I would seriously consider an EV if I could find one in the spec and price that I favour in an ICE. However, on a trip to rain swept Cornwall recently we pulled into a services near Gloucester, the one everyone uses, and observed several EVs charging and others waiting for a vacant charger. The filling station was also busy refuelling ICEs.I wondered what the future would be if ALL of the cars in the services were EVs and required refuelling in the same proportion as the ICEs. Expand that across the whole country and that is a humongous extra load of electricity (and time) required. I accept that recharging times will come down in the future, but I am equally certain that the electricity required to recharge will not come down.

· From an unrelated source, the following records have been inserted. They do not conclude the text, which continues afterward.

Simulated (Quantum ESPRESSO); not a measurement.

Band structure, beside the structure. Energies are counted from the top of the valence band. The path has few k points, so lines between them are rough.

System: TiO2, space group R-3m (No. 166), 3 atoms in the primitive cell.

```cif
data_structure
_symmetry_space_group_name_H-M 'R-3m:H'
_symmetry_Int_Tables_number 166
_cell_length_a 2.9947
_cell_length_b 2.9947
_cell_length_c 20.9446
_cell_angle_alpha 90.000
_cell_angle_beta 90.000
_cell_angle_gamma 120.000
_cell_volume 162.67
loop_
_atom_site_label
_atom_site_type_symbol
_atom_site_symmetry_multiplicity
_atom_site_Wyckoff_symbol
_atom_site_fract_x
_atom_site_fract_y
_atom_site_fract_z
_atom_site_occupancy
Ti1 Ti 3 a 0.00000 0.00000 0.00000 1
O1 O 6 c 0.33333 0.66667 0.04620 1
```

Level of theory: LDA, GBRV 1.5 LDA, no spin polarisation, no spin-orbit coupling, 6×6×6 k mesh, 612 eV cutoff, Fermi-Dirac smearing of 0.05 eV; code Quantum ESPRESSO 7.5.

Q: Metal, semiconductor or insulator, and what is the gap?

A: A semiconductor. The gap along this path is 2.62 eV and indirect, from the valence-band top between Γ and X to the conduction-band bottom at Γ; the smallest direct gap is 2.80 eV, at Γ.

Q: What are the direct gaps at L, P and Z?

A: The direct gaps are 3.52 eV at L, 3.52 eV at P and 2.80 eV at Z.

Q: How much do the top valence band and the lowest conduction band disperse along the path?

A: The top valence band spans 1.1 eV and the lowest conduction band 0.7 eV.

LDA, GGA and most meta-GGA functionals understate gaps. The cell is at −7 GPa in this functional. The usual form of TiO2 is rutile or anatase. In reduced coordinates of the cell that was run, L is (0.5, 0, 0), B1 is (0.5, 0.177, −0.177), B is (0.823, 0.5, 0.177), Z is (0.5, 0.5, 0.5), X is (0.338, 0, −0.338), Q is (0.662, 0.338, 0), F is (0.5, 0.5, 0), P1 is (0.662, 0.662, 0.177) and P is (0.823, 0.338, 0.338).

Are we in danger of creating a new monster in order to have cleaner city air?
Is there a better way?
You and I are going to have to wait quite a while for that EV. It's ICE for the foreseeable future.
Yes, petrol stations are already converting to EV. See all the oil company annual reports. It's a massive money spinner. You drive in, plug in, hop in to buy yourself some overpriced rubbish groceries and cakes, walk out to the car, unplug and drive off.
And for the service areas, it's just the parking bays that get new chargers, they don't even bother to convert the petrol station
"If" Markjay ever sells me his Ioniq 5 - at the right price - I'm certain I would need to use a commercial charger - in the UK - about eight times a year. I can't see much of a problem finding one.
How did you do the numbers to work out that electricity consumption across the UK will go up? UK electricity consumption dropped 19% in Q3 of 2023 - because of the prices.
The national grid reckons that it's got one trillion kWh coming on stream within the next five years.
Take an easy number and call it enough to power three trillion miles a year by British EV owners.
Or roughly a million miles per EV owner, assuming three million EV's in use by 2028
The UK has hit a major milestone as we pass the one trillionth kilowatt hours (kWh) of electricity generated from renewable energy sources, the equivalent of everyone in the UK watching every James Bond movie 13 times a day, every day for a year.